Can you explain how you got to
?

 

[Randyyy]

Oh yea, you are right, that is an error on my part. I flipped my x and y variables and forgot that I no longer had an x under the square root

[MATH]x = y \sqrt{2+y^2}[/MATH][MATH]x^2=y^2(2+y^2)[/MATH][MATH]x^2=2y^2+y^4[/MATH]But how do I continue if I want to isolate y?

 

[pka]

Hey, I am asked to find the inverse of [MATH]y = x\sqrt{2+x^2} [/MATH] if such exist.
x = [MATH]y\sqrt{2+y^2} [/MATH][MATH]y = \frac{x}{\sqrt{2+x^2}}[/MATH] , I know that if x is positive, so is y because [MATH]\sqrt{2+x^2}[/MATH] is always [MATH]\geq[/MATH] 0 no matter x, and it is multiplied by x so the sign in front of y is dependent on the sign in front of x. But how do I go on from here?

Look at the plot. The function is one-to-one, so the inverse exists. See HERE

 

[Deleted member 4993]

Oh yea, you are right, that is an error on my part. I flipped my x and y variables and forgot that I no longer had an x under the square root

[MATH]x = y \sqrt{2+y^2}[/MATH][MATH]x^2=y^2(2+y^2)[/MATH][MATH]x^2=2y^2+y^4[/MATH]But how do I continue if I want to isolate y?

Substitute:

u = y² then you get:

[MATH]x^2=2y^2+y^4 \ \to \ x^2 = 2u + u^2[/MATH]
Now solve the ensuing quadratic equation in 'u' and consequently solve for 'y'.

 

[Randyyy]

[MATH]u^2+2u-x^2 = 0[/MATH][MATH]u= 1 \pm \sqrt{1^2+x^2}[/MATH][MATH]y=\pm \sqrt{1 \pm \sqrt{1^2+x^2}}[/MATH]So I know that y is either positive or negative because of f(x). So the first [MATH]\pm[/MATH] gives me one option, not sure how I deal with the [MATH]\pm[/MATH] under the square roots. can both be valid depending on if my inverse is >0 or 0<?

 

[Deleted member 4993]

[MATH]u^2+2u-x^2 = 0[/MATH][MATH]u= 1 \pm \sqrt{1^2+x^2}[/MATH][MATH]y=\pm \sqrt{1 \pm \sqrt{1^2+x^2}}[/MATH]So I know that y is either positive or negative because of f(x). So the first [MATH]\pm[/MATH] gives me one option, not sure how I deal with the [MATH]\pm[/MATH] under the square roots. can both be valid depending on if my inverse is >0 or 0<?

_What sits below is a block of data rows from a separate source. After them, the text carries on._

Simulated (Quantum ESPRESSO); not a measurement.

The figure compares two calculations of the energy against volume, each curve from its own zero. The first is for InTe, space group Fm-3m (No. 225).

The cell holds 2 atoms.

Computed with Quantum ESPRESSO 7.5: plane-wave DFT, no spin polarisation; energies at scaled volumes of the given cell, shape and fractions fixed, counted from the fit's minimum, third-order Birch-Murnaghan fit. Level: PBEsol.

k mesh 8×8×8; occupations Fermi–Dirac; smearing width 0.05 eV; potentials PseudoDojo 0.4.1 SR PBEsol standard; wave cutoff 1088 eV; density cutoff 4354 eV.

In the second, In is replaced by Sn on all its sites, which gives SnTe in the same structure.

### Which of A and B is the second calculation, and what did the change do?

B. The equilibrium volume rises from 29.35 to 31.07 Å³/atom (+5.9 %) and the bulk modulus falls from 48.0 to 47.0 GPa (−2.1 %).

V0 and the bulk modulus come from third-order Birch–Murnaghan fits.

Check "sign" of the expressions that you have derived.. Can 'y' or 'x' be "complex" numbers?

 

[Randyyy]

I overlooked that fact. You are right.
[MATH] y = \pm \sqrt{1+\sqrt{1^2+x^2}}[/MATH] is really my only solution because [MATH]\sqrt{1- \sqrt{1+x^2}} < 0[/MATH]So how do I pick whether or not I have [MATH] y = \sqrt{1+\sqrt{1^2+x^2}}[/MATH] or if
[MATH] y = - \sqrt{1+\sqrt{1^2+x^2}}[/MATH] or is it so that both solutions can be valid but only one at a time because x and y share the same sign.

 

[Deleted member 4993]

I overlooked that fact. You are right.
[MATH] y = \pm \sqrt{1+\sqrt{1^2+x^2}}[/MATH] is really my only solution because [MATH]\sqrt{1- \sqrt{1+x^2}} < 0[/MATH]So how do I pick whether or not I have [MATH] y = \sqrt{1+\sqrt{1^2+x^2}}[/MATH] or if
[MATH] y = - \sqrt{1+\sqrt{1^2+x^2}}[/MATH] or is it so that both solutions can be valid but only one at a time because x and y share the same sign.

You should have gotten:

u=-1±√(1²+x²) ....... you missed the "-" at the front. Please fix it.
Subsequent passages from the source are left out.